Season of Storms - Susanna Kearsley

Dec 29, 2007 09:21

"In the early 1900s, in an elegant, isolated villa called Il Piacere, the playwright Galeazza D'Ascanio lived for Celia Sands. She was his muse and his mistress, his most enduring obsession. She was the inspiration for his most stunning, original play. But the night before she was to take the stage in the leading role, she disappeared.

Now, in a theatre on the grounds of Il Piacere, Alessandro D'Ascanio is preparing to stage the first performance of his grandfather's masterpiece. A promising young actress - who shares Celia Sands' name - but not her blood - has agreed to star. She is instantly drawn to the mysteries surrounding the play - and to her compelling, compassionate employer. And even though she knows she should let the past go, in the dark - in her dreams - it comes back..."

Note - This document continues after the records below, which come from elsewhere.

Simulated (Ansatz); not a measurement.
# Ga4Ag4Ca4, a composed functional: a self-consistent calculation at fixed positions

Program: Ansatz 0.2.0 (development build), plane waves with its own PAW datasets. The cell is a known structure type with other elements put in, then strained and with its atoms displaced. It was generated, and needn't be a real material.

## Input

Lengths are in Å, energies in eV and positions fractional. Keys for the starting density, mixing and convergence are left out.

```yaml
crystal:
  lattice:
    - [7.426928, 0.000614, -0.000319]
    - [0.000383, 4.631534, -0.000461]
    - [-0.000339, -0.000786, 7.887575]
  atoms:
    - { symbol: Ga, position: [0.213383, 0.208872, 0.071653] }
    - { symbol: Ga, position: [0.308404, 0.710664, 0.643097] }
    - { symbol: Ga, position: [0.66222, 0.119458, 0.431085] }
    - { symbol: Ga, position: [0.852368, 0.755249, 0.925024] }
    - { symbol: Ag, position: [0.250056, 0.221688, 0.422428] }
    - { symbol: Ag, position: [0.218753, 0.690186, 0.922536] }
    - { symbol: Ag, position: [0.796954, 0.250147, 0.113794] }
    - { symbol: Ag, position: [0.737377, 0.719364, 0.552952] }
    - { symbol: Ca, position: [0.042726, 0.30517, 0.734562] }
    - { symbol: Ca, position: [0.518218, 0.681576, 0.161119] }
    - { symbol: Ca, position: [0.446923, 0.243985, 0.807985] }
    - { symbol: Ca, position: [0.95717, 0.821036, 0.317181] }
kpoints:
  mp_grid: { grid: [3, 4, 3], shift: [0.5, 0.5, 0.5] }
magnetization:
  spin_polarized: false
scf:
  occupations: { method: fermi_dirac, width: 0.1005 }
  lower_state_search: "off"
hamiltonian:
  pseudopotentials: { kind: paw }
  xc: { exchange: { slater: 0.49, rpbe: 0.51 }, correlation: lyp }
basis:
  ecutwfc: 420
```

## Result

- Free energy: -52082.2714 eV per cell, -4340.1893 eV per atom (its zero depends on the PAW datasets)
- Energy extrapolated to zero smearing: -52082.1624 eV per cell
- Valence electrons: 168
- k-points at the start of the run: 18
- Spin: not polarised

I've read Susanna Kearsley before, but I'd forgotten how good she is. Just looking at her books, one is easily tempted to lump her in with Nora Roberts and the like, but she's really much better than that. This book, like the others I've read, was very well written, with engaging characters and an original story. She's very good at dropping little twists in here and there, so that by the time you get to the end, the outcome isn't entirely unexpected, but it doesn't turn out quite the way you might have guessed in the beginning. And she's quite skilled at leaving clues about these things, so that you can look back after a reveal and see what led up to it (or, if you read more mysteries and were more attuned to that sort of thing, perhaps you'd have already figured it out by the time you got there), but subtle enough clues that they don't feel like foreshadowing anvils constantly being dropped on your head. And it's a nicely balanced book - not too heavy, but not too frivolous either. Definitely an enjoyable read, and I think I'll add her other books that I haven't read to my list.

Next up: Fall On Your Knees, by Ann Marie MacDonald, assuming it ever makes it to the library for me.